Africa

New FAO report highlights urgent need to restore Africa’s degraded landscape

The first-ever stocktake of Africa’s forests and landscapes, which was released on Wednesday finds slow progress in repairing Africa’s degraded lands and urges ramped up efforts for climate action.

Launched during Africa Climate Week, and the UN Decade on Ecosystem Restoration, the Review of Forest and Landscape Restoration in Africa 2021, shows, that more needs to be done to tap the continent’s opportunity to return land to sustainable production, protect biodiversity, and shield livelihoods in the battle against climate change.

“Despite our efforts, every year more forest disappears, costing the continent a three per cent loss of GDP”, said Abebe Haile-Gabriel, Food and Agriculture Organization’s (FAO) Assistant Director-General and Regional Representative for Africa.

The analysis has been published by FAO together with the African Union Development Agency-NEPAD. 

A grim assessment

Up to 65 per cent of productive land is degraded, while desertification affects 45 per cent of Africa’s land area, according to the review.

And while the overall trend is moving downward, net loss of forests is still increasing in Africa, with four million hectares of forest disappearing every year.

Moreover, Africa’s drylands are increasingly more vulnerable to climate change and their restoration is a priority for adaptation and building resilient and sustainable food systems.

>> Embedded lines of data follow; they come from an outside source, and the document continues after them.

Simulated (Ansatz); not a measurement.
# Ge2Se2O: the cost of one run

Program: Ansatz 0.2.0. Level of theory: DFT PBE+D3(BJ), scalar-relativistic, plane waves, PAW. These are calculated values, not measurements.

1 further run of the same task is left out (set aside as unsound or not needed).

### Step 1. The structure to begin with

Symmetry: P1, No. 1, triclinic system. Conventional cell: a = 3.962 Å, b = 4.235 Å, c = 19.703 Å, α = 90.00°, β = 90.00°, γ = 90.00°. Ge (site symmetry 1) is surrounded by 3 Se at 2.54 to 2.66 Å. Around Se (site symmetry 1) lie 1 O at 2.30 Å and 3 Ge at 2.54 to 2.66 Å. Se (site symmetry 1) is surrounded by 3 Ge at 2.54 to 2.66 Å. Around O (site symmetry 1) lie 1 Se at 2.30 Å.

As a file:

“Degraded forest landscapes intensify the effects of climate change and are a barrier to building resilient and prosperous communities when 60 percent of Africans depend on their land and their forests”, said the FAO official.

Local engagement is key

Most of the projects assessed in the Review have a strong climate change dimension that not only aims to sequester carbon but also to create jobs and reduce the vulnerabilities of rural people to food insecurity.